Lesson 06 · Engineering case study

The vitest-orphan-leak

A real incident from building this fusion. Two harmless-looking facts combined into 16 immortal processes pinning the machine. The fix is a small classic of defensive systems engineering — and a lesson in fixing the interaction, not just one cause.

The incident — 2026-06-23

16 orphaned node (vitest) workers. PPID = 1 (reparented to init), each at ~90–96% CPU, alive for ~11 hours, cwd in this repo. They had been spawned about one every 2 minutes over ~30 minutes by repeated host pnpm test runs.

orphaned workers (PPID=1)

~1550%

total CPU (load avg 34)

~11h

alive, spinning

The two causes — neither fatal alone

This is the heart of the lesson. The leak needed both of these to be true at once:

Cause	What it is
1 · A hanging test	A test that hangs with no teardown — a server/socket/MCP left open, a `setInterval` never cleared, an unresolved promise. On its own: annoying, but you'd notice and Ctrl-C it.
2 · Parent killed without killing the tree	The parent process (a Bash/session timeout) is killed without killing the worker tree. Vitest's `tinypool` forks then reparent to PID 1 and keep spinning. On its own (with tests that exit): harmless.
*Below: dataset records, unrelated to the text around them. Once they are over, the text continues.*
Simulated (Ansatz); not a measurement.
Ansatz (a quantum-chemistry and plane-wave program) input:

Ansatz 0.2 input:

Why "either alone is survivable" matters. A hung test that you kill cleanly takes its workers with it. An orphaned worker that was going to exit anyway exits. It's the combination — a worker that will never exit on its own, detached from any parent that would reap it — that produces an immortal CPU-pinning process. Robust fixes target the interaction.

The fix — two layers, one per cause

A single patch wouldn't be robust: harden the config and a different hang still orphans; add the wrapper and a hang inside the group still pins a core until the wall-clock timeout. Both layers ship.

Layer 1 — make a hang fail, not hang (cause 1)

Bounded timeouts in vitest.config.ts (applied to both root projects via extends) turn an infinite hang into a bounded failure, and the forks pool isolates a stuck file in a child process Vitest force-kills on teardown — so a stuck file can't pin a core indefinitely.

// vitest.config.ts:20-27
// Anti-orphan hardening: a hung test (server/socket/MCP/interval/unresolved
// promise with no teardown) must FAIL on a bounded timeout, never hang a
// worker forever. The `forks` pool isolates hangs in child processes that
// Vitest force-kills on teardown, so a stuck file cannot pin a CPU core.
testTimeout: 15_000,
hookTimeout: 15_000,
teardownTimeout: 10_000,
pool: 'forks',

Layer 2 — make orphaning impossible (cause 2)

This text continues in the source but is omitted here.